Review: Ridley Falcn RS


The Ridley Falcn RS sits in the gap between the Belgian brand’s aero Noah Fast and superlight Helium SLX models.

The idea, says Ridley, is that riders now don’t have to choose between an aero bike or a climbing bike, and can instead have a versatile race machine.

Imagine that: one road bike in your stable! It’s a trend we’re seeing more of across the industry of late.

Ridley says the Falcn RS is a mere 110g heavier than the Helium SLX, despite providing ‘similar’ aerodynamic performance to the Noah Fast, with the aero bike only measurably faster above 50kmh.

As a result, the manufacturer claims the Falcn RS is the most aero sub-850g frame on the market.

This balance of weight and aerodynamics has been achieved by prioritising aero features at the front while making weight-oriented concessions elsewhere, including using a selection of premium Toray carbon fibre types in its layup and a press-fit BB86 bottom bracket.

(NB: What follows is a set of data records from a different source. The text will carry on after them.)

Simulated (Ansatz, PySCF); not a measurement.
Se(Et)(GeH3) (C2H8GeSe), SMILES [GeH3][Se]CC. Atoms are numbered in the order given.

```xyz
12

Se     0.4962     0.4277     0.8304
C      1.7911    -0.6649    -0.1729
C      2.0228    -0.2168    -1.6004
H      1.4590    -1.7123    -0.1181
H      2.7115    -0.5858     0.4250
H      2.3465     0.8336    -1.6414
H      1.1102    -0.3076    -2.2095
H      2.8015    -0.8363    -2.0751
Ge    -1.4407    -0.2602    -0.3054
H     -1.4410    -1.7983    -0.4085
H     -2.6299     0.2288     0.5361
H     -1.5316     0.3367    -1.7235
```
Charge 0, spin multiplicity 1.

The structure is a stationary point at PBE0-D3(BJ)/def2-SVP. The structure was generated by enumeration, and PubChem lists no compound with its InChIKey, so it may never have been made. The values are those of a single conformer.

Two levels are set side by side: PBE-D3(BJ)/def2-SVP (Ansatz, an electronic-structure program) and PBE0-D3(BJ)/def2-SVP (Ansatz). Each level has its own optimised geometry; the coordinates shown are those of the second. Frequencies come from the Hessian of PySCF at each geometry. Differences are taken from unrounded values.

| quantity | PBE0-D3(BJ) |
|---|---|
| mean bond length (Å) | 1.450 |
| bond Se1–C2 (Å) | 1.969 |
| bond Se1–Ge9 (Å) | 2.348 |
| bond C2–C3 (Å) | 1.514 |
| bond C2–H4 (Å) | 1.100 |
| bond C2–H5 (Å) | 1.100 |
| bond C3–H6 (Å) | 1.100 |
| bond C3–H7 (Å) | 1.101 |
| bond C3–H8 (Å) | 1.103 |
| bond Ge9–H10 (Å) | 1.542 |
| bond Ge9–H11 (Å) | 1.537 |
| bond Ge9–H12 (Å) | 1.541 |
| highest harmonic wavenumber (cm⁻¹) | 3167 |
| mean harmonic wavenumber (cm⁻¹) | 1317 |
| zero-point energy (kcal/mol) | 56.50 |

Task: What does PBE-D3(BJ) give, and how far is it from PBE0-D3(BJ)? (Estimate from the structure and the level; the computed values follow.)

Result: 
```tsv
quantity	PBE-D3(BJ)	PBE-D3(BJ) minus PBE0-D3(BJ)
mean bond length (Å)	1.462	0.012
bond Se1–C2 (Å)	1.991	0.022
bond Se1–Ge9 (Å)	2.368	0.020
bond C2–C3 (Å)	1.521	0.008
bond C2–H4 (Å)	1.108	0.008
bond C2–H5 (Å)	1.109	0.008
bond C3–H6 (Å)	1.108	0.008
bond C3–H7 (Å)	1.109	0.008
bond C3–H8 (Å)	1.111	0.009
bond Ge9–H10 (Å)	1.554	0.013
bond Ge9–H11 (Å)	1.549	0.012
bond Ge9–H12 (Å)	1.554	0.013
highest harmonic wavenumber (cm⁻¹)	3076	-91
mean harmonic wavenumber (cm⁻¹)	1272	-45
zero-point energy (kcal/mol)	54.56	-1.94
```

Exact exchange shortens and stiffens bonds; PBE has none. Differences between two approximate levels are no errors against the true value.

Ridley believes this standard offers the best compromise between stiffness and light weight, as the shell can be formed as part of the frame with no extra metal inserts required.

A deepened head tube combined with what Ridley calls a ‘fork crown diffuser’ aims to intentionally induce turbulence before the airflow hits the down tube.

The result is claimed to create 10% less drag than a traditional fork crown at 50kmh. A convenient side effect of this widened, scooped out fork crown and wide bottom bracket is the bike can provide clearance for up to 34mm tyres, something that only a handful of competitors can match.

Ridley says the bike has been optimised around 28mm tyres, but the option to go wider is there, and it’s good to see the days of designing aerodynamic performance around impractically narrow tyres seem to be over.

While I wouldn’t suggest taking the Falcn RS on a full-blown gravel ride, the ability to fit 34mm rubber does allow for some flexibility and comfort when route planning if it happens to take in the odd dirt road, badly surfaced lane or, in apt tribute to Ridley’s Belgian heritage, a cobbled sector.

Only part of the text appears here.